Draft release notes for the GitHub Release tagged v0.6.0. The body below is what should go in the Releases page when you cut the tag — that triggers .github/workflows/release.yml and publishes to npm via Trusted Publishing.

crimes@0.6.0 is the detector-and-scoring completion release. Three product-surface releases in a row (0.3.0, 0.4.0, 0.5.0) left two PRD-named milestones outstanding: M2 (the risk model — real per-finding churn / test_gap / blast_radius) and the long tail of named detectors in PRD.md §8. 0.6.0 closes both and adds the full /docs/ Starlight site under crimes.sh/docs/.

Highlights:

  • 18 new detector types, grouped into four categories:
    • Architecture / dependency graph (4): layer_violation, circular_dependency, deep_import, high_fan_in_fan_out.
    • IA completion (5): orphaned_destination, parallel_destination, permission_ia_drift, action_label_drift, command_drift_docs_code_drift.
    • Frontend / UI agent-risk (6): design_token_escape, accessible_interaction_risk, duplicate_component_shape, responsive_fragility, copy_ia_drift, visual_regression_review_hint (removed in 0.7.5 — its churn-based trigger was a poor proxy for “needs visual review”).
    • Duplication (3): exact_duplicate_block, near_duplicate_block, duplicated_role_status_plan_check.
  • Per-finding scores — every Finding.scores now carries real blast_radius, churn, and test_gap values backed by the import graph, git history, and the test-file index. The agent_risk score rolls them into a single ordinal ranking. See docs/scoring.md.
  • Shape-aware large_function for CLI registrars — the cli_command_registrar shape recognises Commander-style register*Command(program) wrappers and their .action(...) callbacks. Threshold raised from the domain default (60) to 200, severity capped at low / medium. Fixes the dominant false- positive cluster from crimes@0.5.0 self-scan.
  • Shape-aware large_file for test suites — the new test_file shape matches **/*.{test,spec}.[jt]sx? and __tests__/**, applies a 1500-line threshold (vs. 300 for domain code), and caps severity at low / medium. Tunable via thresholds.largeFile.<shape>. Addresses the dogfood pattern of legitimately-large test files (e.g. reporter.test.ts at 910 lines) tripping the God File charge.
  • todo_density self-reference exemption — files whose source contains the literal TODO|FIXME|XXX|HACK token sequence (the detector source itself, or fixtures/tests of it) are now skipped. Stops the detector from flagging its own implementation. Prose that mentions one marker name in passing is unaffected.
  • crimes hotspots <subdir> enclosing-repo lookup — running crimes hotspots packages from a monorepo root no longer reports “not a git repo” and falls back to severity-only ranking. The command walks upward to find the enclosing repo, runs git log there with a pathspec scoped to the passed directory, and re-roots paths to the scan root.
  • detectors.disable breadcrumbcrimes scan / context / diff now emit a one-line stderr notice when crimes.config.json has wholesale-disabled ≥ 3 detectors, steering teams toward per-finding crimes ignore for narrow exceptions. Suppressed when stdout is piped or --no-color is set.
  • Full /docs site at crimes.sh/docs/ — every existing markdown page in docs/ is now routed under crimes.sh/docs/ via Astro + Starlight. The landing page at crimes.sh/ is unchanged — Astro’s base: '/docs' keeps the two surfaces disjoint.

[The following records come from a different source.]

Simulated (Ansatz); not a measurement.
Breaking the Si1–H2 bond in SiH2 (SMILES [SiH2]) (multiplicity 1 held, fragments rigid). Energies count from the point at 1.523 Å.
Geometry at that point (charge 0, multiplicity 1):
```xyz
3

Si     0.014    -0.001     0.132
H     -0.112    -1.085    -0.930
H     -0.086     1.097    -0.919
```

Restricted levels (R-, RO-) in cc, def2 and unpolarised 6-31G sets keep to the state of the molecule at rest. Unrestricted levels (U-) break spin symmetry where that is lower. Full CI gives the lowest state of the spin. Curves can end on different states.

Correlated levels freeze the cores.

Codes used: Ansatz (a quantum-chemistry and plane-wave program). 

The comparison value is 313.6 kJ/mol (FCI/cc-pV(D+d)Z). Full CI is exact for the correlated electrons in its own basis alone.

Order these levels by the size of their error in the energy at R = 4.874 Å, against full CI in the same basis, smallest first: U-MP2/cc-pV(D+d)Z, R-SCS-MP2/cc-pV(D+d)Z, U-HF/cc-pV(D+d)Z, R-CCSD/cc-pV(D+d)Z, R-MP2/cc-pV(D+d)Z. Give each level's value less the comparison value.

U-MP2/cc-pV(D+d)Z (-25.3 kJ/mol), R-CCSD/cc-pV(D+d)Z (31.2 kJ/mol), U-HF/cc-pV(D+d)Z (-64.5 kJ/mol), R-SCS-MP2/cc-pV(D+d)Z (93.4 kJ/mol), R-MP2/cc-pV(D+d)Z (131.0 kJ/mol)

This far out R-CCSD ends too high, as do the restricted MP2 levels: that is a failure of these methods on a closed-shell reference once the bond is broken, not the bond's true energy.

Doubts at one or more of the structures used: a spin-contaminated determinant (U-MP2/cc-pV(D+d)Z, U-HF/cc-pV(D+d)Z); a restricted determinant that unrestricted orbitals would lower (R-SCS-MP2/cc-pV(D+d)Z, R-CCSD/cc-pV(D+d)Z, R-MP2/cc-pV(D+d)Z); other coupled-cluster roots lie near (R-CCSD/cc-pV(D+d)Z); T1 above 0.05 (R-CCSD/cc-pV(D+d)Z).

All additions are additive and backwards-compatible. No schema_version bump, no required field changes, no new CLI commands — every new capability surfaces through the existing command set.

This release ships ~16 new detectors in one batch. The 0.4.0 lesson was that noise erodes trust faster than missing detectors do, so each new detector defaults to conservative confidence and lowmedium severity at threshold. Where a heuristic can be wrong, the finding text uses hedged phrasing (“appears to”, “may”) rather than asserting semantic truth.

If you upgrade and see findings you disagree with:

  1. Run crimes explain <id> to read the per-detector rationale.
  2. If the finding is a known-exception, file an issue at github.com/ortomate/crimes/issues with the JSON output — 0.7.0 is the structured-testing milestone that re-tunes thresholds based on real-repo evidence.
  3. Or suppress with crimes ignore, which carries a reason field and shows up in audit-suppressions.

If you run crimes baseline check --fail-on medium in CI, the new detectors will surface findings that weren’t in your baseline (by definition — they’re new). Two paths:

Terminal window
# Path A: re-snapshot the baseline so the new findings are accepted.
crimes baseline save
git add .crimes/baseline.json && git commit -m "Re-pin baseline after crimes 0.6.0 upgrade"
# Path B: temporarily raise the gate so only `high` findings break CI
# while you audit the new ones.
crimes baseline check --fail-on high

high-severity findings are reserved for circular_dependency at ≥ 3 files; every other new detector defaults to medium or lower.

  • No new CLI commands. 0.5.0 was the product-surface release; every new 0.6.0 capability surfaces through scan, context, hotspots, diff, explain, baseline, and init.
  • No structured testing baseline. That’s 0.7.0. The 0.5.0 dogfood appendix in .planning/archive/0.6.0-detector-scoring-completion.md §20 is the starting point; the 0.7.0 milestone runs the same self-scan after 0.6.0 lands and feeds threshold tuning into 0.8.0+.
  • No fixture extension for every new detector. The bundled fixture at examples/messy-ts-app continues to exercise the pre-0.6.0 detector set; full coverage of all 18 new types is pulled into the 0.7.0 evidence-loop work.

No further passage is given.